For me, the man’s humiliation is a triumph. It’s like I’ve conquered something. If a man is humiliated by cross-dressing, that makes [him] more submissive
.

—M
ORGAN
L
EWIS

Fantasies of being cross-dressed as a naughty or wanton woman are particularly popular. For the male-to-female TV who wants to be a shameless hussy, cross-dressing is a license to express lust without emotional penalty. In his ordinary masculine role the TV tends to behave with scrupulous sexual tact, but in the feminine role he may not constrain to control his libido, since the dominant has “forced” him to display his deepest sexual passions.

Our research suggests that most transvestites are not interested in high-intensity activity, such as heavy pain. Instead, they tend to prefer less physically arduous activity.

Sometimes [submissive] fantasies are linked with other forms of sexual behavior, such as urolagnia or scatological themes involving feces. Another theme that sometimes appears is bondage wherein the male is forced to wear restrictive clothing—corsets, helmets, arm-binders
, et cetera—
and held in a manner that prevents his motion and/or removal of the clothing
.

—R
OGER
E. P
EO

Typically, there is heavy emphasis on psychological games and roleplaying: lengthy scenarios during which the TV is dressed, powdered, wigged, made up, and erotically coerced into acting like a female by the dominant. Head trips are prevalent, and many fantasize about being displayed before other dominatrices. Some TVs enjoy combining gender play with ageplay; they may wish to be a misbehaving daughter or a naughty niece. Some TVs are infantilists and wish to be cross-dressed in baby clothing.

Whatever form the play takes, the TV who engages in D&S eroticism is more likely to favor flamboyant or fetishistic clothing than are more sexually conservative TVs.

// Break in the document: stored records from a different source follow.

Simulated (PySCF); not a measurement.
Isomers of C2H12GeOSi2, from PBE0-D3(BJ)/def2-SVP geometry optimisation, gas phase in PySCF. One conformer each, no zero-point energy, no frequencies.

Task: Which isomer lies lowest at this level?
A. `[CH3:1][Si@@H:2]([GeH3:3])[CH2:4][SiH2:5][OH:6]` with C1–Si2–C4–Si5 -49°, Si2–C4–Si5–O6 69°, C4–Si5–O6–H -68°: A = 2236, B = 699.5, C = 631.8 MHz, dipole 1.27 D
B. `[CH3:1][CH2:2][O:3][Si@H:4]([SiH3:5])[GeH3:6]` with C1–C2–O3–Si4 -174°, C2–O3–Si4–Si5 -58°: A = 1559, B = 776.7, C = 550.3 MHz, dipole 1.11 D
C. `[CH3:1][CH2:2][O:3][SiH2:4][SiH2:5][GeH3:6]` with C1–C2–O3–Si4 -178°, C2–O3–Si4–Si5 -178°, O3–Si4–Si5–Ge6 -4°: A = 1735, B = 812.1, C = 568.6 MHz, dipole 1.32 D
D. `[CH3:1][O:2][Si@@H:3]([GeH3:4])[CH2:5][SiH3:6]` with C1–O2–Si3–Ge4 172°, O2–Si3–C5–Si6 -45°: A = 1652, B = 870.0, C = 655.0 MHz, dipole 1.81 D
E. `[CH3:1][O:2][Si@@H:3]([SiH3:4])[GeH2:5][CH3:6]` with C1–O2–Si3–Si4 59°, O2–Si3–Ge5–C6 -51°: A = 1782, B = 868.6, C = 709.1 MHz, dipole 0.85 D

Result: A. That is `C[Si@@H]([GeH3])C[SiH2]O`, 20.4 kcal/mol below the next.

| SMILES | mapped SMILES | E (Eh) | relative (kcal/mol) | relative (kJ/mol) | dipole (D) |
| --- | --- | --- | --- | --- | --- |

I think my choice of style and attitude in cross-dressing probably relates to D&S interests. I like leather and PVC and denim and fetish styles
.

—D
EIRDRE

A number of interviewees said that they dressed according to their own image of the exquisitely sexy woman. The cross-dresser feels more sexually exciting—and may have better access to submissive feelings—when emulating these role models.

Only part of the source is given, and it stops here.